Hybrid integration, as it has evolved over the years, plays a very positive role in the creation of a variety of complex value-chain ecosystems supporting numerous digital business initiatives.

The definition of hybrid integration, reflecting the changing nature of these initiatives, has evolved as well. It ranges from: supporting SaaS apps to B2B data sources from partners and suppliers presented as a mashup in a portal; to integrating big data and backend systems to support mobile applications.  As these and other initiatives continue to proliferate, the definition of hybrid integration will continue to morph as well.

 Time for an Upgrade

The rapid evolution of existing initiatives, and an accelerated pace in the creation of new use cases is a clear indication that it’s time to upgrade your hybrid integration capabilities.

For example, imagine that you work in a line-of-business (LOB) that is highly data-driven such as a Customer Success Department.  Access to up-to-the minute information about your customers is critical to your operation. You no longer can wait for the traditional 24-hour IT cycle to obtain operational reports that tell you if your customers need help, details their latest purchases, and tells you which customers are critical to contact.

These days if customers are having bad experiences with your product or service, they will take advantage of other options and churn almost immediately. This is particularly true in today’s subscription-based online environments, which allow a customer to turn off the service and go elsewhere with a few keystrokes.  You need to be able to predict if and when such an event may occur so that you can take corrective action before the customer says “I’ve had enough.”

As a member of our hypothetical Customer Success Department, you also need tools that can analyze a number of different data points gathered from customer support tickets that indicate how often they responded to marketing offers. You even want to read the tweets they have posted about you and your company or be notified immediately if a steady, big ticket customer drops off your radar.

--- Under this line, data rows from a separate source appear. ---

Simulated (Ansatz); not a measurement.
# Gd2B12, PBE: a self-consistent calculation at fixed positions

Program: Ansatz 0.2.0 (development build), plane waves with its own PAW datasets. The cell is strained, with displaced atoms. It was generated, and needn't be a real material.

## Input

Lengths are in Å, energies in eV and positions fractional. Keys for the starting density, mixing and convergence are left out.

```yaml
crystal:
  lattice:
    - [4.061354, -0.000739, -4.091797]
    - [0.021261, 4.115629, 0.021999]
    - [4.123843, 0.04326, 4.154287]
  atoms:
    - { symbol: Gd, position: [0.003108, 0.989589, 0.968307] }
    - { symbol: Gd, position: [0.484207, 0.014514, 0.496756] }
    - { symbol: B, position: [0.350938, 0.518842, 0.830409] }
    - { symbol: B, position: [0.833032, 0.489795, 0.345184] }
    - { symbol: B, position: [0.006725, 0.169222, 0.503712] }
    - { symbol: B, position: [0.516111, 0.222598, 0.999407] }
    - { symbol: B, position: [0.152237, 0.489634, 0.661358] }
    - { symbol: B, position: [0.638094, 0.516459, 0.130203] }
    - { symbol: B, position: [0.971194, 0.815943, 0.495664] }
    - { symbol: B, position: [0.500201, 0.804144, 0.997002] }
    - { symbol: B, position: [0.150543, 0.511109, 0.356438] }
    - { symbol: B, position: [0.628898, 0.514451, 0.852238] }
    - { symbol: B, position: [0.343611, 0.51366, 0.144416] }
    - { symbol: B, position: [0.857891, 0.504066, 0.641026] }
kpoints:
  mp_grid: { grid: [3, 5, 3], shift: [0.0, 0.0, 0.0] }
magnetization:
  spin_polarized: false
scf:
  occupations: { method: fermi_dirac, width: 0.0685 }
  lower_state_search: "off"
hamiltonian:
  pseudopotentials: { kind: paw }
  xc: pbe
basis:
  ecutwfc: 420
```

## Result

It’s readily apparent that collecting data from all these different data sources, aggregating that data, and deploying the correct filtered business rules and triggers to alert the Customer Success management team represents a lot of work for IT. And the Customer Success Department is only one use case – there are many others such as marketing, finance, and the supply chain – all can benefit from being notified when pre-determined business parameters are not being met. This alert has to be issued before a critical threshold has been reached so the LOB can take corrective action in a timely and decisive manner.

To deploy these hybrid integration services in a world that has become increasingly data-driven and characterized by a 24/7 competitive environment will probably require an upgrade of your data integration service, including all layers of the cloud stack. This kind of intensive rework extends beyond the infrastructure and platform layers, or a few tweaks to your software-as-a-Service (SaaS) applications.

To achieve the kind of insights described in the Customer Success Department applications described above requires a solid cloud-based infrastructure built to support your most demanding Big Data needs. This includes the ability to handle great quantities of streaming data.

The data technologies you select – whether they are NoSQL databases, or some other major real-time big data protocol, must be specifically tailored to work with the large volumes of real time streaming data that are required in today’s competitive environment. This includes a secure cloud-based integration platform that allows your users to connect their applications with one another and transfer data between them. Browser-based graphic development tools are complemented by ready-made integration actions, flow templates, components and connectors that make data integration easy.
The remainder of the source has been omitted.